Archive for curse of dimensionality

new estimators of evidence

Posted in Books, Statistics with tags , , , , , , , , , , , , on June 19, 2018 by xi'an

In an incredible accumulation of coincidences, I came across yet another paper about evidence and the harmonic mean challenge, by Yu-Bo Wang, Ming-Hui Chen [same as in Chen, Shao, Ibrahim], Lynn Kuo, and Paul O. Lewis this time, published in Bayesian Analysis. (Disclaimer: I was not involved in the reviews of any of these papers!)  Authors who arelocated in Storrs, Connecticut, in geographic and thematic connection with the original Gelfand and Dey (1994) paper! (Private joke about the Old Man of Storr in above picture!)

“The working parameter space is essentially the constrained support considered by Robert and Wraith (2009) and Marin and Robert (2010).”

The central idea is to use a more general function than our HPD restricted prior but still with a known integral. Not in the sense of control variates, though. The function of choice is a weighted sum of indicators of terms of a finite partition, which implies a compact parameter set Ω. Or a form of HPD region, although it is unclear when the volume can be derived. While the consistency of the estimator of the inverse normalising constant [based on an MCMC sample] is unsurprising, the more advanced part of the paper is about finding the optimal sequence of weights, as in control variates. But it is also unsurprising in that the weights are proportional to the inverses of the inverse posteriors over the sets in the partition. Since these are hard to derive in practice, the authors come up with a fairly interesting alternative, which is to take the value of the posterior at an arbitrary point of the relevant set.

The paper also contains an extension replacing the weights with functions that are integrable and with known integrals. Which is hard for most choices, even though it contains the regular harmonic mean estimator as a special case. And should also suffer from the curse of dimension when the constraint to keep the target almost constant is implemented (as in Figure 1).

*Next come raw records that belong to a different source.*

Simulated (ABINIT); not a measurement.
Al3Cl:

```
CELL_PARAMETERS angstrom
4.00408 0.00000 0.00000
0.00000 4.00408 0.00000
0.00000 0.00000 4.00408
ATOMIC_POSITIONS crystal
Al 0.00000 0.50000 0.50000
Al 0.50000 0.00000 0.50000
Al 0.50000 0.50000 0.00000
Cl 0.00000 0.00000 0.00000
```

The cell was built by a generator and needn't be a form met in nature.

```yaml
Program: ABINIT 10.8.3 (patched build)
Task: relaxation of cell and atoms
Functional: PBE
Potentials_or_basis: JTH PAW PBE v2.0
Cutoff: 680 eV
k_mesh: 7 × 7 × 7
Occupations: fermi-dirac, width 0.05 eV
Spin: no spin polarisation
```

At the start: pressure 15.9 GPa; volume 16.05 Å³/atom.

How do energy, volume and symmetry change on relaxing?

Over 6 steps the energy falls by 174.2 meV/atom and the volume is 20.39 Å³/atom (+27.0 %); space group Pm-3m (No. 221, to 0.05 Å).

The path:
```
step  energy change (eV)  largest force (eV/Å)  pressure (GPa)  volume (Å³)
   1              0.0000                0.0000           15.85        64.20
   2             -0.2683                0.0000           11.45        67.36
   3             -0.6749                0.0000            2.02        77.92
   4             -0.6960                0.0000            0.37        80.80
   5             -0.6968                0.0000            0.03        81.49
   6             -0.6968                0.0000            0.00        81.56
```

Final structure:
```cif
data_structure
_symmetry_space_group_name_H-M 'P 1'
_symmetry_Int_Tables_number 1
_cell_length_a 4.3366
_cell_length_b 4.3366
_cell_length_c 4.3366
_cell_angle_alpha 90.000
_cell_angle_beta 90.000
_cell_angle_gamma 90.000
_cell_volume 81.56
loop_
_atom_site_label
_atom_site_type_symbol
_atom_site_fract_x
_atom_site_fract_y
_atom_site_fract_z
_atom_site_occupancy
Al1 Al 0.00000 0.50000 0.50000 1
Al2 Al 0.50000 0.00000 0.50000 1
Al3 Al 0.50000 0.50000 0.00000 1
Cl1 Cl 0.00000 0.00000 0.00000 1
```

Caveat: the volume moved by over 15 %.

The method, when properly calibrated, does much better than harmonic mean (not a surprise) and than Petris and Tardella (2007) alternative, but no other technique, on toy problems like Normal, Normal mixture, and probit regression with three covariates (no Pima Indians this time!). As an aside I find it hard to understand how the regular harmonic mean estimator takes longer than this more advanced version, which should require more calibration. But I find it hard to see a general application of the principle, because the partition needs to be chosen in terms of the target. Embedded balls cannot work for every possible problem, even with ex-post standardisation.

 

Metropolis-Hastings importance sampling

Posted in Books, Statistics, University life with tags , , , , , , , , , on June 6, 2018 by xi'an

[Warning: As I first got the paper from the authors and sent them my comments, this paper read contains their reply as well.]

In a sort of crazy coincidence, Daniel Rudolf and Björn Sprungk arXived a paper on a Metropolis-Hastings importance sampling estimator that offers similarities with  the one by Ingmar Schuster and Ilja Klebanov posted on arXiv the same day. The major difference in the construction of the importance sampler is that Rudolf and Sprungk use the conditional distribution of the proposal in the denominator of their importance weight, while Schuster and Klebanov go for the marginal (or a Rao-Blackwell representation of the marginal), mostly in an independent Metropolis-Hastings setting (for convergence) and for a discretised Langevin version in the applications. The former use a very functional L² approach to convergence (which reminded me of the early Schervish and Carlin, 1990, paper on the convergence of MCMC algorithms), not all of it necessary in my opinion. As for instance the extension of convergence properties to the augmented chain, namely (current, proposed), is rather straightforward since the proposed chain is a random transform of the current chain. An interesting remark at the end of the proof of the CLT is that the asymptotic variance of the importance sampling estimator is the same as with iid realisations from the target. This is a point we also noticed when constructing population Monte Carlo techniques (more than ten years ago), namely that dependence on the past in sequential Monte Carlo does not impact the validation and the moments of the resulting estimators, simply because “everything cancels” in importance ratios. The mean square error bound on the Monte Carlo error (Theorem 20) is not very surprising as the term ρ(y)²/P(x,y) appears naturally in the variance of importance samplers.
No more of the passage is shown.